Given that $M_1\not=M_2, n=pq$ where $p,q$ are large primes and $\gcd(e,\varphi(n))=1$, how to prove/disprove that
$$M_1^e\equiv M_2^e\ (\textrm{mod}\ n)$$
is impossible? That is: I'm thinking about the case that two distinct messages $M_1,M_2$ has the same encrypted-text $C=M_1^e\mod n=M_2^e\mod n$.
I've tried a proof that using CRT and lead to a contradiction $M_1=M_2$ but it is a little bit complicated so I want to know is there any possible (simpler) alternatives.
On
Note that $\phi(n)=\phi(p)\phi(q)$. Assume that the given is possible for some $M_1\not\equiv M_2 \pmod{n}$.
First suppose that $p,q\nmid M_1$. You will have that $p,q\nmid M_2$. Hence, using Fermat's theorem, you have $M_1^{p-1}\equiv 1\pmod{p}$, and $M_2^{p-1}\equiv 1\pmod{p}$. Now using $(e,\phi(n))=1$, we also deduce that $(e,p-1)=1$, hence there exists integers $a,b$ such that $ea+(p-1)b=1$. Using these integers, observe that, $$ M_1^{e}\equiv M_2^{e}\pmod{p} \quad\text{and}\quad M_1^{p-1}\equiv M_2^{p-1}\pmod{p}\implies M_1^{ae+b(p-1)}\equiv M_2^{ae+b(p-1)}\pmod{p}, $$ namely, $M_1\equiv M_2\pmod{p}$ ,and similarly, $M_1\equiv M_2\pmod{q}$, however since $n\nmid M_1-M_2$, this is a contradiction.

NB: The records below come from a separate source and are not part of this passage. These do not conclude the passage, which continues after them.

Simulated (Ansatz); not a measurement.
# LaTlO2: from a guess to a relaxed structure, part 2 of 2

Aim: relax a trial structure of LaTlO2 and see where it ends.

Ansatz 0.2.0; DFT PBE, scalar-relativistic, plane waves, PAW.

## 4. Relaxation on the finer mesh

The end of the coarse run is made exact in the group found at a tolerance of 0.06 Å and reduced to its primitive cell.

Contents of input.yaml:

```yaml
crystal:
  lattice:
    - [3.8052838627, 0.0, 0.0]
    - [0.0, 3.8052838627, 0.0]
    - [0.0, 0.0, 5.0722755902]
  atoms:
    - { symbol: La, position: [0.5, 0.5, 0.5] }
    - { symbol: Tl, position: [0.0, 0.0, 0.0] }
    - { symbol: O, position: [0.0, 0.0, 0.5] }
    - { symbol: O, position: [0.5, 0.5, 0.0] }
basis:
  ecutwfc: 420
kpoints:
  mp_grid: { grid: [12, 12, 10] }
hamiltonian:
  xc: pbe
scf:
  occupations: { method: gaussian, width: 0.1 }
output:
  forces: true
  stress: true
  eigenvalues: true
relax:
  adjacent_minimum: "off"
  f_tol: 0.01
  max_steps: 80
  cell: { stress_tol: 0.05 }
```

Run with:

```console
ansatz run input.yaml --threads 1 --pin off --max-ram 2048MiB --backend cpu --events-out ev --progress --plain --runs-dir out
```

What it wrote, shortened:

The other case can also be handled similarly.
I posted a proof here that RSA is a bijective map from $\mathbb{Z}_n$ to itself, provided that $(\phi(N),e) =1$, and where the message space is the set of classes modulo $N$, the modulus.
So if we assume (as we must) that we are working in that message set, the RSA mapping has an inverse (using the exponent $d$ as described) and is in particular injective.
I also use the CRT, but why not? It's a basic tool in number theory. It's not "complicated".